Succeed by avoiding these three mistakes

Editor's note: Jamie Love is the CEO of Monumental. 

Picture this: you’re launching a new product or service and have the right marketing strategy in place for your website, branding and design, but when it comes to keeping the momentum going once it’s out in the world, you’ve run out of budget. What happens then? 

We see it all the time. The most common occurrence is that there is often an overspend in the initial stages of marketing then when it comes to amplifying those marketing methods, there are no funds to support it.

A person in a yellow sweater holding a pen and calculator.

With new brands in particular, there is a mountain of work that needs to be completed to introduce a product into a new market, which requires a larger budget. Here is a breakdown of the most common no-no’s and ways to fix them to ensure budgets are correctly utilized to generate results from day one. 

Mistake No. 1: Waiting to involve a growth marketing agency

Most companies will wait until all marketing setup is completed – i.e., branding and website –  before engaging with a growth marketing partner. This creates a disjointed relationship, as the marketing agency will need to adjust very quickly to what has already been completed, meaning it could slow down the process.

By bringing them in sooner – maybe a few months after the start of the process – they can be involved with the process to help make things run smoother – for example, they can help support the website set-up with their knowledge of SEO and the proper architecture for a business site. 

For branding, a growth marketing agency can help understand what channels need to be covered. Whilst you might think you have knowledge of all the avenues needed to launch, we guarantee that there’s something you haven’t thought of. A growth marketing agency can help refine the exact brief to ensure the creative can easily be deployed across channels, rather than having to engage in redesigning assets once they are on board. 

This will waste not only money but precious time too. 

Mistake No. 2: Assuming a beautiful website will equal sales

Another common misconception with marketing is that designing and building a stunning website will automatically attract the right customers to your business. Whilst we would love to say that is correct, it’s very far from the truth.  

In fact, the website is just the beginning of the journey, helping to facilitate and create a landing page for your customers to go once they’ve discovered your brand. There’s a lot more that goes into it than that. It’s worth gaining a better understanding of the ecosystem that makes up growth marketing and how different channels are implemented; what is their place and purpose within that overall journey? 

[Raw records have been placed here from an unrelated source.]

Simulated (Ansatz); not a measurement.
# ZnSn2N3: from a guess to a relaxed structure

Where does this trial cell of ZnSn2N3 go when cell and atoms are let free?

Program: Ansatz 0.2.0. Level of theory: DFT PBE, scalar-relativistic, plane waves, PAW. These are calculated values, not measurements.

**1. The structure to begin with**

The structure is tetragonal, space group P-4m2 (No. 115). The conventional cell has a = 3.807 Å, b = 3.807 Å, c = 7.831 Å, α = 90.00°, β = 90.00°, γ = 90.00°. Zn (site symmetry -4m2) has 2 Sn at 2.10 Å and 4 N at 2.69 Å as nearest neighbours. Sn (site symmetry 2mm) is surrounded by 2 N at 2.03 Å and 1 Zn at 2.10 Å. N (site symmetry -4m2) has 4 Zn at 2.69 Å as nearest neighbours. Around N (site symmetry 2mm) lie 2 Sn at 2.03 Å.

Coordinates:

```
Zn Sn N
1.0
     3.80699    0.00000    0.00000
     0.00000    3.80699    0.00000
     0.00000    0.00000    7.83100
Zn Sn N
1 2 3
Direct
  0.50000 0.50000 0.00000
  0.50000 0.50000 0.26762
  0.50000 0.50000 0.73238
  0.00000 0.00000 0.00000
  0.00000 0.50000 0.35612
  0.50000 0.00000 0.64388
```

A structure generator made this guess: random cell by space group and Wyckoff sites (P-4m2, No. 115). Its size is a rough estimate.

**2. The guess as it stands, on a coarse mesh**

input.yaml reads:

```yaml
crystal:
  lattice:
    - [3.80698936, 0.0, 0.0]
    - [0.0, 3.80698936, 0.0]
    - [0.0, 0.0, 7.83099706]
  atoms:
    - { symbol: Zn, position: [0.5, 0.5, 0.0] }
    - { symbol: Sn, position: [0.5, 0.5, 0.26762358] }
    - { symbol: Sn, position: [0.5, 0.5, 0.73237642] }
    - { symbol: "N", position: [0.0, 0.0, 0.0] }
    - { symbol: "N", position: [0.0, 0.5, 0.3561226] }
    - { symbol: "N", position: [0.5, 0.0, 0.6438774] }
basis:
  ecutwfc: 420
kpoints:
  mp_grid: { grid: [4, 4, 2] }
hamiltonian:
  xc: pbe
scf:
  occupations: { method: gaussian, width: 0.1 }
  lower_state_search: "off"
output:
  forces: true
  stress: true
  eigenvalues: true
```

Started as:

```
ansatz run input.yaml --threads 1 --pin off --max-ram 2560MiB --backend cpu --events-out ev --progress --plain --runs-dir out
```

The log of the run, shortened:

Having spoken to hundreds of startups, the misconception is that the investment in a website alone will generate growth, whereas it's a foundation for initiating and kickstarting that growth. This is a setup piece, and the focus needs amplifying later on – the spend is usually placed within the setup stage and clients have their hands tied when it comes to developing it further. 

Start small with your website, just to create your designated landing page and then build up to a pricier one later down the line. 

Mistake No. 3: Thinking everything should be perfect

Here’s a trade secret: perfectionism is overrated.

Nothing is ever perfect in business, especially in those start-up stages. So stop trying to achieve it. 

To help with the scale-up process, and to rid the idea of perfection, think of building an MVP that can be used to gather feedback from a bunch of early adopters. This will provide you with valuable insight into your goods or services that can help with future product development. 

By doing this, it will save you precious time and money as you can scale from this MVP, as opposed to having everything done and perfect before the launch. Not only that, but it will remove a lot of stress in these initial stages, as you’ll have an idea of what works and what doesn’t.